Comparative Analysis of Financial Sentiment Models

Table of Contents

  1. Introduction
  2. Experimental Setup
  3. Methods Used
  4. Results and Discussion
  5. Effectiveness of Selected Model
  6. Future Research Paths
  7. Conclusion
  8. Data Source
  9. Related Work that I took inspiration from

GitHub Repository

The code and additional resources for this project can be found in my GitHub repository: Financial Sentiment Analysis Modelling.

1.0 Introduction

The financial market is susceptible to public sentiment, which can significantly influence stock prices and market trends. News headlines are vital information sources that sway investor behaviour. However, the sheer volume of news articles and social media posts generated daily makes it challenging to assess sentiment accurately and promptly manually, highlighting a need for an automated solution to process and analyse vast amounts of textual data quickly and efficiently.

Financial institutions and investors can significantly benefit from a sentiment analysis model that provides real-time insights into how the market is fluctuating. Such a tool can enhance investment strategies, improve risk management, and lead to better financial outcomes.

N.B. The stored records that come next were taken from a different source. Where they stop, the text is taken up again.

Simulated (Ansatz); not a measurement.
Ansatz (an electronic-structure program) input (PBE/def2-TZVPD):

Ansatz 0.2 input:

This report, researched and compiled by Alex Melocco, presents an analysis of different models’ performance in financial sentiment analysis. The primary objective is to evaluate and compare the effectiveness of various natural language processing models in classifying financial news into positive, neutral, or negative sentiments. The models examined include TextCNN, LSTM, Bi-GRU, VADER, and BERT. The analysis aims to identify the most suitable model for real-world applications in the financial sector, considering both accuracy and computational efficiency.

1.1 Motivations

The motivation for this project stems from the abundance of research papers covering financial sentiment analysis on extremely large datasets. I aimed to theorize the effectiveness of similar models in a less commercial environment, where access to resources is limited. Smaller datasets, especially with models such as BERT, can significantly affect performance. This research was conducted to address real-world NLP problems that lack access to large datasets, and to provide a comparison between models trained on large versus small datasets, which is crucial for understanding their practical applicability.

2.0 Experimental Setup

The project uses the dataset constructed in the paper Good Debt or Bad Debt: Detecting Semantic Orientations in Economic Texts. The dataset consists of 4840 English language, each with an associated class of “positive”, “neutral”, or “negative”. Each label was chosen based on the consensus of up to 12 annotators Finland’s Aalto University School of Business. The dataset is then further segmented into subsets based on the number of annotators that agreed with a given label, the splits are presented below:

Subset Number of Entries
Sentences with 100% agreement 2259
Sentences with greater than 75% agreement 3448
Sentences with greater than 66% agreement 4211
Sentences with greater than 50% agreement 4840

This project uses the “Greater than 50%” split in order to maximize training data and expose the model to a dataset more representative of real world data. The dataset can be found here.

As the dataset does not contain specifically separated test and validation data, during preprocessing the dataset is split into train, test and validation data in an 80:10:10 ratio, to maximise training data. The success of a given model is evaluated on the accuracy of the trained model over the test dataset.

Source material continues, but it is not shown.